As if it needed any more of a boost, two-time defending champion Oracle Team USA will start the 35th America’s Cup match ahead 1-0.
Owned by software billionaire Larry Ellison and skippered by Australian Jimmy Spithill, Oracle Team USA sailed a masterful race on Bermuda’s Great Sound on the final day of the qualifiers Saturday to beat Emirates Team New Zealand and earn a bonus point in the 35th America’s Cup match that starts June 17.
It’s just one of the radical departures from tradition in this America’s Cup, which, perhaps fittingly, is being sailed on the northern tip of the Bermuda Triangle.
Imagine if the World Cup final started with one team already ahead by a goal. Or the World Series starting with one team already up by one game.
That’s similar to what Oracle gained.
“We just won a race in the Cup, boys. Good work,” tactician Tom Slingsby told his crewmates after Oracle’s fast, 50-foot catamaran splashed down off its foils at the end of the race.
There’s still plenty to get used to in this America’s Cup. This is the first time the defender has sailed with the challengers in the preliminaries. It’s the first time a bonus point has been awarded for the match. Oracle will need to win only six races starting June 17. The challenger will still need to win seven in order to pry the oldest trophy in international sports away from powerhouse Oracle.
“I think the point could end up being incredibly important,” said Spithill, who forced Team New Zealand skipper Peter Burling into a penalty at the start and won by 29 seconds in a rematch between the teams that sailed the epic 2013 America’s Cup match. “Clearly that was our goal coming into the competition. We wanted that point, like the rest of the teams.
“Every win you can get in the America’s Cup ac match is extremely powerful and I’m very, very proud of the team to have held their own under some serious pressure today, both on and off the water, to get the job done today,” Spithill said.
Spithill knows how valuable wins are in the match. In 2013, Oracle started the America’s Cup showdown with the Kiwis down two points after being penalized in the biggest cheating scandal in the regatta’s 166-year history. Oracle struggled for speed in the early races and replaced tactician John Kostecki with British sailing star Ben Ainslie. The Kiwis reached match point at 8-1 and were way ahead in what would have been the clinching race, but it was abandoned after the time limit expired on a fluky day on San Francisco Bay. Oracle then won eight straight races in one of the greatest comebacks in sports to keep the Auld Mug.

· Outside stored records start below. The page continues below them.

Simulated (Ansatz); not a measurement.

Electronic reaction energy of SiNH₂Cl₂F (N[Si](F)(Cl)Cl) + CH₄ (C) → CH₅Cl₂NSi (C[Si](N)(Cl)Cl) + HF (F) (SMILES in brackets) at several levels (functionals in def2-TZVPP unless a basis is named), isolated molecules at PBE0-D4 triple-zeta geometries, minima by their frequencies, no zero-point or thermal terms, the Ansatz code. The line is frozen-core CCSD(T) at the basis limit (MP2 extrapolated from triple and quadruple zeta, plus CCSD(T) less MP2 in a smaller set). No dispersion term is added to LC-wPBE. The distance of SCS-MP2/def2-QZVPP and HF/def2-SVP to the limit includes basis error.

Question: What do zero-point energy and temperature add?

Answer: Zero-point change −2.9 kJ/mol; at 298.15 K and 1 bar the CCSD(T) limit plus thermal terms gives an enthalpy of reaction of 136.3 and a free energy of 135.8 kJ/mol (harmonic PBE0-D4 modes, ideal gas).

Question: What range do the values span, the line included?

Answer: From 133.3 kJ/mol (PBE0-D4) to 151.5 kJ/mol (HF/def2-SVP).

Coupled with two wins in these round robins, Oracle has won 10 straight races against Team New Zealand.
“We obviously weren’t good enough out there today,” said Burling, who has won Olympic gold and silver medals. “But we’ll address that and come back stronger.”
Oracle will now train on its own while the challengers sail their semifinals, which start Sunday, and finals.
Top-seeded Emirates Team New Zealand chose Ainslie’s syndicate, Land Rover BAR, as its opponent in the semifinals. That leaves SoftBank Team Japan to face Sweden’s Artemis Racing in the other semi.
Had Team New Zealand won Saturday’s race, would have earned a bonus point if it made it through to the match.
The normally crack Kiwi crew was penalized twice, including at the start when it forced Oracle, the right-of-way boat, to bear away as the 50-foot catamarans jockeyed for position at the line. The Kiwis had to clear the penalty by slowing to two boat lengths behind Oracle.
Team New Zealand crossed ahead of Oracle on the third leg but Spithill squeezed through the gate mark in the lead.
The Kiwis later committed an unforced penalty when it strayed across the course boundary and had to slow again.
Oracle came back later Saturday and beat Land Rover BAR. In other races, Land Rover BAR beat Team Japan and Artemis Racing beat Groupama Team France, which was eliminated Friday.